Traders are likely to continue keeping the debt-plagued euro at arms-length which has helped push the British pound close to four-year highs against the single currency. However, Bank of England minutes will be a worry for investors while the pound could slip to fresh fresh-week lows against the safe haven US dollar if US retail sales data and the International Monetary Fund’s growth forecasts strengthen global growth concerns.
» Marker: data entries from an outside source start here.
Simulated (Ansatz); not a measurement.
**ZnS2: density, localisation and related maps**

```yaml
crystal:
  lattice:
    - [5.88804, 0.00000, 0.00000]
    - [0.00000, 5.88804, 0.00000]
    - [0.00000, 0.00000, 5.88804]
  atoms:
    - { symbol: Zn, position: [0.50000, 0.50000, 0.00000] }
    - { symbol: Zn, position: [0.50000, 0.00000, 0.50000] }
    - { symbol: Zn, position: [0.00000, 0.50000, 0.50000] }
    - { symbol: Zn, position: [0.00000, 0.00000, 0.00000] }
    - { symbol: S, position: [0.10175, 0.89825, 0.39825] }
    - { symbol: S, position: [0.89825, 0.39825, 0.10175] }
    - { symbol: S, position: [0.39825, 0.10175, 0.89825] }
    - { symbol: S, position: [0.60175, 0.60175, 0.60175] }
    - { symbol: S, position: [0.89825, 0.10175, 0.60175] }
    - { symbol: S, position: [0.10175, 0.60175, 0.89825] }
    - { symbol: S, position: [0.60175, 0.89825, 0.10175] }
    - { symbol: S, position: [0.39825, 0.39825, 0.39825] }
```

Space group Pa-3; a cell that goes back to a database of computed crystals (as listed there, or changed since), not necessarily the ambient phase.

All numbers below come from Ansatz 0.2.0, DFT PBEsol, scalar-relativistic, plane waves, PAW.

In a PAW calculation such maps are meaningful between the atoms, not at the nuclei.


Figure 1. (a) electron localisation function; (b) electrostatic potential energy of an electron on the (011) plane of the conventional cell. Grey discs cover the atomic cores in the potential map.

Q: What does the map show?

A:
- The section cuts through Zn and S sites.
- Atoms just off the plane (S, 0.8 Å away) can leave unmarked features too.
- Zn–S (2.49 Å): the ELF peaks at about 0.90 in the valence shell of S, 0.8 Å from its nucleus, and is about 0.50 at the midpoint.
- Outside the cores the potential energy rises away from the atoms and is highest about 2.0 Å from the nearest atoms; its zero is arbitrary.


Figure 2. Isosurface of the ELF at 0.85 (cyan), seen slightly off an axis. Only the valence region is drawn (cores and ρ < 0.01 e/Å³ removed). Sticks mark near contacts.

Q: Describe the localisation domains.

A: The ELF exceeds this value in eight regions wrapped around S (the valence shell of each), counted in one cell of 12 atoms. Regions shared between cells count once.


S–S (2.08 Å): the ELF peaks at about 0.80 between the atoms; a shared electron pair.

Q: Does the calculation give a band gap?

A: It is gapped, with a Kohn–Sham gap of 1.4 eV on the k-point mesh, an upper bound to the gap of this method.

The pound managed a little elevation from improved market sentiment and heads comfortably above recent five-week lows against the US dollar and within reach of four-year highs versus the euro. Standing in the way of further advancement for the British currency will be the release of minutes from the Bank of England’s July 4-5 meeting. The notes will put on view the dialogue between the monetary policy committee before its recent decision to pump another £50bn of freshly printed money into the recession-hit economy. The minutes will be published in between key data on British inflation and unemployment and the pound may lose ground quickly if investors suspect a worsening economic outlook to spur policymakers into yet more emergency action.

US dollar

The US dollar’s record-breaking exploits will be put to the test with Federal Reserve chairman Ben Bernanke set to update Washington on the current condition of the US economy. The likely outcome of Mr Bernanke restating the dangers which lie ahead for the world’s number-one economy and going over another potential quantitative easing safety net if prospects worsen, should leave the US currency open to more speculative attacks.

Euro

The closely watched ZEW sentiment survey covering the month of July may help investors calculate the increasing damage Europe’s debt crisis is causing to the German economy which also adds pressure on to resist putting up more support for the eurozone’s debt-strapped periphery. The shared currency is already under a mountain of weight after a downgrade by Moody’s to Italy’s credit rating which has put the country’s finances back under the microscope alongside Spain.

Japanese yen

With a very quiet local economic calendar, the yen is expected to take its cue from global events, especially the Federal Reserve’s semi-annual update on the US economy. Additional concerns about global growth and more talk around the Federal Reserve quantitative easing plans should keep the yen from any material moves lower.